It should be observed that the focused letters whose phonemes are searched for can consist of a consonant string or a vowel string. This means that the process can obtain the corresponding phonemes without breaking the consonant or vowel strings. This can aid in avoiding a lot of unnecessary and misleading conversions. Also, each occurrence of the context segment is counted. Therefore the longest segment and the most frequent one play a dominant role in determining the letter-to-sound conversion. Further, the dictionary can be built up recursively so that it covers the data where basic rules can be learned. These basic rules should predict a significant part of the big dictionary accurately
So configured, the resultant dictionary and corresponding process are relatively well suited to facilitate various symbol-to-sound activities in a way that potentially requires less memory than prior approaches. In addition, the described platform and processes are well suited in particular to support the pronunciation of words that are not actually included in the dictionary for whatever reason, thereby meeting a significant existing need.
Those skilled in the art will recognize that a wide variety of modifications, alterations, and combinations can be made with respect to the above described embodiments without departing from the spirit and scope of the invention, and that such modifications, alterations, and combinations are to be viewed as being within the ambit of the inventive concept.

Claims (25)

1. A method of correlating symbols with sounds, wherein at least some of the symbols can correspond to a plurality of sounds and at least some of the sounds can correspond to a plurality of symbols, comprising:
providing a dictionary comprising a dendroid hierarchy of branches and nodes, wherein each node represents no more than one of the symbols and wherein each such symbol as is represented at a node has only one corresponding sound associated with that symbol at that node, and each branch includes a plurality of nodes representing a string of the symbols in a particular sequence;
automatically using the dictionary to translate an input comprising a given integral sequence of the symbols into a corresponding integral sequence of sounds.

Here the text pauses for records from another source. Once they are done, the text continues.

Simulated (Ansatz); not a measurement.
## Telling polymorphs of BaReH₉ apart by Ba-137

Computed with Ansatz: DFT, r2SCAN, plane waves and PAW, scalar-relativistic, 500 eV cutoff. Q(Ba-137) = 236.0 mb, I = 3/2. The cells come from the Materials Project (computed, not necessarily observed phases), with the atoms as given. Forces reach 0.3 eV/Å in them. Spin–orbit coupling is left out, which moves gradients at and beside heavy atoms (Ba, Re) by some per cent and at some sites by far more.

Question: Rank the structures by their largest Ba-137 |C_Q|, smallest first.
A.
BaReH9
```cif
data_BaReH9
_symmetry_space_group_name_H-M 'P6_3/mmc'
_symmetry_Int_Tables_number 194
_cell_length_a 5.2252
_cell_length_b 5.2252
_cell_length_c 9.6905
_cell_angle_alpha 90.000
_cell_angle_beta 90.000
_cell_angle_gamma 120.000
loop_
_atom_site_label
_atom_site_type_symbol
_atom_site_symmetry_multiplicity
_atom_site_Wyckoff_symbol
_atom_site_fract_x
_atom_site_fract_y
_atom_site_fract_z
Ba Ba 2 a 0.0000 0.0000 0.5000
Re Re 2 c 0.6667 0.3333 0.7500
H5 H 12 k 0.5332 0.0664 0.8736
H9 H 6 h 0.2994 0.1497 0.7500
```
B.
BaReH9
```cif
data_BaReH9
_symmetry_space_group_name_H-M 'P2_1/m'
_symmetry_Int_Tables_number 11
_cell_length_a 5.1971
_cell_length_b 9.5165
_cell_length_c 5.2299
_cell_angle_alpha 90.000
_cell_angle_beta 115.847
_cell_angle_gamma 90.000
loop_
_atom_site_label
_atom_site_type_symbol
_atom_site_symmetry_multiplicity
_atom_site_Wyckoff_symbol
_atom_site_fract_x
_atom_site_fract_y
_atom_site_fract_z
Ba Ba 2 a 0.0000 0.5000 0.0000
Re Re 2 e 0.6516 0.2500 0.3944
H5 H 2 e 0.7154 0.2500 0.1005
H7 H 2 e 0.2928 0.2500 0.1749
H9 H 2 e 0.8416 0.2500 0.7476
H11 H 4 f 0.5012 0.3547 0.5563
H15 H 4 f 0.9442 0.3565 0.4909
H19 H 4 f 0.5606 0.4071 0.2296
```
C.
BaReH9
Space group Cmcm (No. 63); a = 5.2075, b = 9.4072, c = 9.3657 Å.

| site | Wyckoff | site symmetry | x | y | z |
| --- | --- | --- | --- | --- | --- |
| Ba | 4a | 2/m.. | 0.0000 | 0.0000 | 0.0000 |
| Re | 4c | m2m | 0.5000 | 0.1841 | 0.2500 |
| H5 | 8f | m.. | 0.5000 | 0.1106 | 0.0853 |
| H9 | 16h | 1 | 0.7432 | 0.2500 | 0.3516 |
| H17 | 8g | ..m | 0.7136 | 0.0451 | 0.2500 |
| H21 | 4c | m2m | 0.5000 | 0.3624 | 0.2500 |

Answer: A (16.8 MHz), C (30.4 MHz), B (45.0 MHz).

2. The method of claim 1 wherein at least some of the symbols comprise alphanumeric textual characters.
3. The method of claim 2 wherein at least some of the symbols comprise combined alphanumeric textual characters.
4. The method of claim 1 wherein at least some of the sounds comprise phonemes.
5. The method of claim 4 wherein the phonemes each comprise units of a phonetic system of a spoken language, which units are perceived to be single distinct sounds in the spoken language.
6. The method of claim 1 wherein at least some of the strings of the symbols constitute at least one of a grammatical prefix, suffix, stem, and morpheme.
7. The method of claim 1 wherein providing a dictionary comprising a dendroid hierarchy of branches and nodes further includes correlating a probability indicator with each such symbol as is represented at a node to provide an indication of how frequently the corresponding sound associated with the symbol at that node has been selected for use when translating an input that included the symbol at that node.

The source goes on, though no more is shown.